Secure FPGA RISC-V SoC Forgoes Heatsink

What you’ll learn:

How a cool FPGA needs so little power.
The importance of a smaller RISC-V SoC FPGA.
What the PolarFire SoC means to RISC-V developers.
Why security and reliability are key to PolarFire’s success.

Very-low-power FPGAs have been around for a while, but often there’s the need for those that can handle high-speed serial interfaces like PCI Express or incorporate hard-core processors. Microchip’s latest PolarFire release actually fills out the lower end with a 50K logic elements (LE) and an SoC version with 25K LE that has the same five-core, RISC-V processor complex as the higher-end PolarFire SoC family (Fig. 1).

1. Microchip targets the mid-range FPGA market with its PolarFire FPGA and PolarFire SoC that incorporates multiple, hard RISC-V cores.

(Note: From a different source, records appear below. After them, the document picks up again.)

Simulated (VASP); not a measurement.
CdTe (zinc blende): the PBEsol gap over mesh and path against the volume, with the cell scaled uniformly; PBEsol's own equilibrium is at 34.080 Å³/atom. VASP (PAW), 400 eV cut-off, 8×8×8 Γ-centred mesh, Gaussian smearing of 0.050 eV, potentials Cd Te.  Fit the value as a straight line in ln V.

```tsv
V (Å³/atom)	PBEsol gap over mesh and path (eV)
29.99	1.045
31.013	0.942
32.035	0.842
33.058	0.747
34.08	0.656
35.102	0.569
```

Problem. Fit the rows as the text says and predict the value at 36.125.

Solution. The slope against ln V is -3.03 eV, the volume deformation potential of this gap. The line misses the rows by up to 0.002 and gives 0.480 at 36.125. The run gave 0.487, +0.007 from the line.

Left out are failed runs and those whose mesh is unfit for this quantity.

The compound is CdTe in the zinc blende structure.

The new, smaller solution can cut power consumption by 30% to 50%—from a family that’s already lower power than its competitors. Thus, these FPGA solutions can run without the need for a heatsink (Fig. 2). Microchip estimates that it costs $1.50/W to dissipate heat, including additions like fans and heatsinks, employing a cold wall in the design, or adding thicker traces on a PCB to redistribute heat. This does put low power parts in perspective when it comes to cost reduction.

2. A thermal view (top left) of Microchip’s PolarFire FPGA development board (bottom left), which has no heatsink, is compared to a competitive FPGA solution that runs hotter and needs a heatsink to work.

The PolarFire FPGA family includes 12.7-Gb/s transceivers and multiple PCI Express (PCIe) Gen 2 endpoint/root ports. It’s also possible to use additional interface ports for high-speed interfaces such as Ethernet using FPGA logic. These types of high-speed interfaces are common in high-end FPGAs but less so in FPGAs with a lower LE count.

The smaller PolarFire FPGA and SoCs are pin-compatible with larger Microchip devices, providing an upgrade path. The FPGA and SoC versions fit into an 11- × 11-mm package. The FPFS025T 25K LE SoC does have a change to address the more limited pin count—a 16-bit DDR memory interface versus the 32-bit version found in the higher-end PolarFire SoCs.

Soft or Hard RISC-V

Microchip has been a RISC-V advocate even as it supports a range of other microcontroller and microprocessor architectures. RISC-V is essentially just a configurable, instruction set architecture (ISA). The implementation supports the ISA, but implementations can vary with different performance characteristics such as silicon footprint, performance, or power.

RISC-V can be implemented in an FPGA; Microchip’s development software supports soft-core RISC-V configurations (Fig. 3). Even the smallest PolarFire SoC can handle a RISC-V core with space left for additional logic.

3. A 4K120 SLVS-EC-to-CoaxXpress bridge can be implemented using the 50K LE PolarFire FPGA. This includes a soft-core RISC-V processor.

The PolarFire SoC uses a standard RISC-V subsystem regardless of the FPGA logic capacity. The MPFS025T is just the smallest currently available. However, though the same chip package provides a single soft core in all FPGA solutions, there are five RISC-V cores in the subsystem. One manages the system while four cores provide a solution that can run operating systems like Linux (Fig. 4). The system supports secure boot and includes a 128-kB boot flash memory plus a DDR memory control for off-chip storage.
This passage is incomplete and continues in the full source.